Understanding the geometry of the cross $\operatorname{Spec}(k[x,y]/(xy))$ Let $k$ be an algebrically closed field, then $\operatorname{Spec}(k[x,y]/(xy))$ can be viewed as the union of two affine lines, but I cannot link this idea with the algebrical formalism. In particular I would like to find the points (closed, dense, etc...) and their residue fields.
Does exploiting the immrsion map $\operatorname{Spec}(k[x,y]/(xy))\to\operatorname{Spec}(k[x,y])$ induced by the projection make sense?
Another thing which suprise me is that apparently there is no dense point...
 A: Let's start by understanding points in $\operatorname{spec}(k[x,y]/(xy))$. First examine closed points. A closed point is a maximal ideal in $k[x,y]/(xy)$. But by the correspondence theorem for rings, these are in bijection with maximal ideals $\mathfrak{m}\subset k[x,y]$ that contain the ideal $(xy)$. We know maximal ideals in $k[x,y]$ are just $\mathfrak{m}=(x-a,y-b)$, and for $(xy)$ to be contained in one of these we need either $a=0$ or $b=0$. In other words, $\mathfrak{m}$ must correspond to a point on either the $x$ or $y$-axis.

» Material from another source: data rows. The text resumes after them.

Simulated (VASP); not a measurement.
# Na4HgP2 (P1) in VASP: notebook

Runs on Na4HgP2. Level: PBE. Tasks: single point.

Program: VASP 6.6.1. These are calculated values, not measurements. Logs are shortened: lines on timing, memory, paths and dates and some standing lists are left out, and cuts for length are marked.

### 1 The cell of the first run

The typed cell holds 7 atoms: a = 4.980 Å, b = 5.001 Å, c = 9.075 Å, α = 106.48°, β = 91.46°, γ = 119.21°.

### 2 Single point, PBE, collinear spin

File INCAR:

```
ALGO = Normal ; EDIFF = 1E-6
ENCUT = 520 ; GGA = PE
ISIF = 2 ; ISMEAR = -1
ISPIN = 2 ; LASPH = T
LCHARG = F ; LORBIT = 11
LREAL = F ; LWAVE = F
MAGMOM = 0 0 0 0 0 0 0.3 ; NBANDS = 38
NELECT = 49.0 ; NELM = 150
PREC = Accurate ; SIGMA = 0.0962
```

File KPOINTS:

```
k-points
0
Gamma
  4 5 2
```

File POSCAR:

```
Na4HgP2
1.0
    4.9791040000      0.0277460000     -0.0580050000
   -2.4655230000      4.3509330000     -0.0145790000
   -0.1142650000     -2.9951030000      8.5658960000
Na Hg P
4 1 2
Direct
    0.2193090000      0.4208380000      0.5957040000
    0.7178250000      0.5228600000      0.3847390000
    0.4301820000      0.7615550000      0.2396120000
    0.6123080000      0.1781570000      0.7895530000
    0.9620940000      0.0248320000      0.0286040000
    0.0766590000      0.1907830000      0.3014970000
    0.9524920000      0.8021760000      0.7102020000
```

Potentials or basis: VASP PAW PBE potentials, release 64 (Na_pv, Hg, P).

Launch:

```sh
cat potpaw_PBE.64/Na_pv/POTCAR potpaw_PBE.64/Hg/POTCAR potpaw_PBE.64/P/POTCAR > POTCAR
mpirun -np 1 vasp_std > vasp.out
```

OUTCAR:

As for non-closed points, you just want prime ideals that aren't maximal in $k[x,y]/(xy)$. Again by correspondence, these are prime ideals $\mathfrak{p}$ in $k[x,y]$ containing $(xy)$. These are fully described in Miles Reid's book "Undergraduate Commutative Algebra," page 22. When $k$ is algebraically closed, prime ideals in $k[x,y]$ are just $0$, $(f)$ for irreducible $f(x,y)\in k[x,y]$, and the maximal ideals. So, prime ideals in $k[x,y]/(xy)$ are of the above form and must contain $(xy)$. This only leaves the maximal ones and the ideals $(f)$ where $(xy)\subset (f)$. That is, $f=x$ or $f=y$ (since $f$ is irreducible). Thus, there are only two prime non-maximal ideals: $(x)$ and $(y)$ in $k[x,y]/(xy)$, each corresponding to the generic points of the irreducible components, namely the $y$ and $x$-axes respectively. 
As for residue fields: since $k$ is algebraically closed, the residue fields at any closed point will just be $k$. At the two prime ideals, you'll pick up either $k(y)$ or $k(x)$. Here's an example computation. Let $L$ be the reside field at the prime ideal $(x)$. We get
$$
\begin{align*}
  L = [k[x,y]/(xy)]_{(x)} &\cong \frac{k[x,y]_{(x)}}{(xy)_{(x)}}\\
&\cong \frac{k[x,y]_{(x)}}{(x)_{(x)}}\\
&\cong \left(\frac{k[x,y]}{(x)}\right)_{(0)}\\
&\cong k[y]_{(0)} = k(y).
\end{align*}
$$

Explanation of the isomorphism $\frac{k[x,y]_(x)}{(x)_{(x)}} \cong (k[x,y]/(x))_{(0)}$. In general, if $I\subset R$ with $I$ an ideal and $R$ a ring, and $S\subset R$ a multiplicative set, there is an isomorphism
$$
  S^{-1}R/S^{-1}I \cong \bar{S}^{-1}(R/I),
$$
where $\bar{S}$ is the image of $S$ in $R/I$. 
To see this, start with the exact sequence $0\to I\to R \to R/I\to 0$. Then since localization is exact, we have the sequence
$$
  0 \to S^{-1}I \to S^{-1}R \to S^{-1} (R/I)\to 0.
$$
When we form the localization $S^{-1}(R/I)$ we are really forming $\bar{S}^{-1}(R/I)$, since we only care about how the elements of $S$ act modulo $I$. (There may be a more formal argument for this, but this is at least how I think about it. This statement is also exercise 4 in Section 3 of Atiyah & Macdonald.)
In our example, $I=(x)$ and $S=k[x,y]-(x)$, and so $\bar{S} = (k[x,y]-(x))/(x)$. But if we take a polynomial $f(x,y)$ not divisible by $x$, then the map $k[x,y]/(x) \to k[y]$ sending $f\mapsto f(0,y)$, which won't be identically the zero polynomial. That is, we can identify $\bar{S}$ with all nonzero elements of $k[y]$, and whence $\bar{S}=k[y]-(0)$. This explains the subscript $(0)$.